On 11 April 1987 the Italian writer Primo Levi fell to his death in the house where he had lived for most of his life. More than 40 years after his rescue from a Nazi concentration camp, it now seemed that Levi had committed suicide.
Levi's account of Auschwitz, 'If This Is A Man', is now recognised as one of the essential books of mankind. No other work interrogates our recent moral history so incisively or conveys the horror of the Nazi genocide more directly and profoundly. Written with great urgency to bear witness, the book put Levi among the foremost writers of our time.

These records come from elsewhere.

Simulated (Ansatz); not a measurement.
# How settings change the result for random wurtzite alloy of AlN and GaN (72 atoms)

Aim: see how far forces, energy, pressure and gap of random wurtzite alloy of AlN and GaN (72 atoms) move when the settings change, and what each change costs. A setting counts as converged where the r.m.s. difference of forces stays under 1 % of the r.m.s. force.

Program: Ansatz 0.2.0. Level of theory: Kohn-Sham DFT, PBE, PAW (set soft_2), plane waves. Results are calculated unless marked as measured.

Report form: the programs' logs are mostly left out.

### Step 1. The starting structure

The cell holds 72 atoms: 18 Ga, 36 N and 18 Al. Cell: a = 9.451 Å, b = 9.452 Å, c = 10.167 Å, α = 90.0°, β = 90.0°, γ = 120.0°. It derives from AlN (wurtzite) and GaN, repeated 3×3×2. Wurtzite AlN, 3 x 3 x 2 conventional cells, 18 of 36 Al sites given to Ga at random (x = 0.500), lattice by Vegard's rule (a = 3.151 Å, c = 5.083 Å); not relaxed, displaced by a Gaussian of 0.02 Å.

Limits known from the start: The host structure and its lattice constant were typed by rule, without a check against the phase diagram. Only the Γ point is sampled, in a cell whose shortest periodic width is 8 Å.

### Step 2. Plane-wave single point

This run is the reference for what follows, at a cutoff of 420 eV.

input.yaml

Ian Thomson spent over five years researching this book in Italy and elsewhere researching this rich and definitive biography. He traced the daughter of Levi's German superior at Auschwitz along with scores of other witnesses. New light is shed on Levi's recurring depressions and vital new information is unearthed regarding the writer's premature death. A witty, resilient man, Levi had suffered dark moods long before he was deported. The suicide of his grandfather, ninety-nine years earlier, is chronicled for the first time.
Levi was a chemist and for much of his working life he ran a paint and varnish factory outside Turin. His science fantasies, essays, poems and memoirs are now loved by a wide readership for their sharp intelligence, humour and humanity. This matchless biography unravels the strands of a life caught between the factory and the typewriter, family and friends.